My manuscript has gone to my mentor for second round feedback. Time to sharpen the saw. 😅 

Interesting concept. Well done.


Yes, me too. My first manuscript was rejected by everyone who saw it, mostly with an anodyne reply. I only really liked one rejection response, though I'd have liked it more if it had been an offer of representation 😆 

You might want to treat yourself to some special teabags or even a nice new teapot/cup because agents are quite generous with rejections. Fingers crossed you'll be swapping tea for champers soon though 😉  

Oops, missed 'heard'. Too focussed on the looking! ;-)

Don't know if I'm too late here, but a lot will depend on the age of your protagonist. Publishers have the idea that kids 'read up' which means the protag will be 3-4 years older than them. I slightly disagree because my kids often read about characters the same age or only slightly older then them, but I think you'd better go with the publishers ideas here ;-)

So the first thing I'd do is look at that. Then I'd say your word count is really high for MG and you might be asked to cut it down if you're aiming below 13 and even if you're aiming slightly above. 

Hope that helps.

Hi Nissa. I'm in the SCWBI Facebook group, but I'm not a fully paid up member. Part of the reason is I live in Spain so the major advantage of being part of a writing group that SCWBI offers is a bit more complicated and I'm not sure I'd get enough out of it.

Welcome to the group.

Sarah

Well done, David; that's great news. It says a lot about the 1-2-1s too. Fingers crossed for you.

The advice above sounds pretty good to me, I'd definitely give them a nudge.

Yes, I understand that in some contexts, when what comes after is what the narrator is actually seeing, it can be simply deleted. But there are many instances with 'look' or similar looking verbs where it's use describes for the reader the actions of the characters involved, perhaps it describes their changed focus. For example:

‘Where are you from?’ 

I paused, momentarily, then carried on sketching.

‘Here.’ I didn’t look up. I didn’t want to see her face.

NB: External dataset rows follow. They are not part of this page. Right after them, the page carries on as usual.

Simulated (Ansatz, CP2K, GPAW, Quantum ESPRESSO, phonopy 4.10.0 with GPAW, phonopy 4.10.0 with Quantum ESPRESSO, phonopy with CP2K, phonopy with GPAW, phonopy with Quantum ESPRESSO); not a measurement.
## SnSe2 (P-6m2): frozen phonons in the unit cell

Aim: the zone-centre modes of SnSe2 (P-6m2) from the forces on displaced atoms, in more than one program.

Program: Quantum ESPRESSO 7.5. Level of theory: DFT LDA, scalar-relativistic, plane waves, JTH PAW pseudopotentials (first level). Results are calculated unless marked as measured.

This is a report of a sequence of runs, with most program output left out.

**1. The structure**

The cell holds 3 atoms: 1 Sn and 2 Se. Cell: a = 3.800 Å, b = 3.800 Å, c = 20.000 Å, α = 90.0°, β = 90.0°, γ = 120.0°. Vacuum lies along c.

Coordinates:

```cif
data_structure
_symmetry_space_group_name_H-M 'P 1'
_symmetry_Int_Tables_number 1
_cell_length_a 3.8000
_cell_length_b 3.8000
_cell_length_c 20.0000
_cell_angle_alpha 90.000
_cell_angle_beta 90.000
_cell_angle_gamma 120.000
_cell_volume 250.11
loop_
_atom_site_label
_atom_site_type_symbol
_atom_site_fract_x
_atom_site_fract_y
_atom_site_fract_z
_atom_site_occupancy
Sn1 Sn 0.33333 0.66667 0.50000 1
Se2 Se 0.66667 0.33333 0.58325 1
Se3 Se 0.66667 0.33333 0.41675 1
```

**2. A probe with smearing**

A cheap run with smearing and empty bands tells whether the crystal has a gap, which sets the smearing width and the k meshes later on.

‘Really? But you sound kind of … different.’ Now I looked up. ‘I mean, it’s weird because you don’t, but then you do.’ She snort-laughed. Shrugged.

Here, I especially want to contrast her NOT looking at one point to her giving in and looking in the following dialogue line.

Another example:

She switched pencils and started shading the underbelly of her dog with the soft lead. Then silence. I looked up. Her pencil was poised over the page, her head cocked to one side. I followed the line of her eyes. The unfamiliar boy...

Here I see I could eliminate 'I looked up' but this action is caused by the silence and it takes the reader through the scene to help visualise it, like blocking in a play, I suppose.

One more example (she's been sent a cryptic picture by Frankie):

I examined the scrap of paper. Turned it over. And back again.

‘Why would he…?’ I heard the crazies’ in-joke tittering and looked back at Frankie to see his tongue protruding from his mouth, wagging. 

So here (similarly to no. 2) her looking is caused by the tittering and then leads to her seeing Frankie's stupid expression - to me it seems critical to creating the picture, almost like a series of camera shots would lead the viewer through the bits s/he should be focussing on to grasp the story effectively. 

Am I just way off mark here?

Having done the full sweep of common filtering words now, I see my biggest issue is 'look'. Weird thing is I'm loathe to change it though - it almost feels like 'look' is a fairly neutral verb (like 'said' in dialogue tags) and changing it to a stronger verb like glance, glimpse, stare, peer, etc. if anything draws more attention when I just want the reader to see the scene in their head, There's definitely a place for the stronger verbs but I hate to use them when I just want to show some simple blocking moves. <big sigh>

Anyone else have a 'look' problem?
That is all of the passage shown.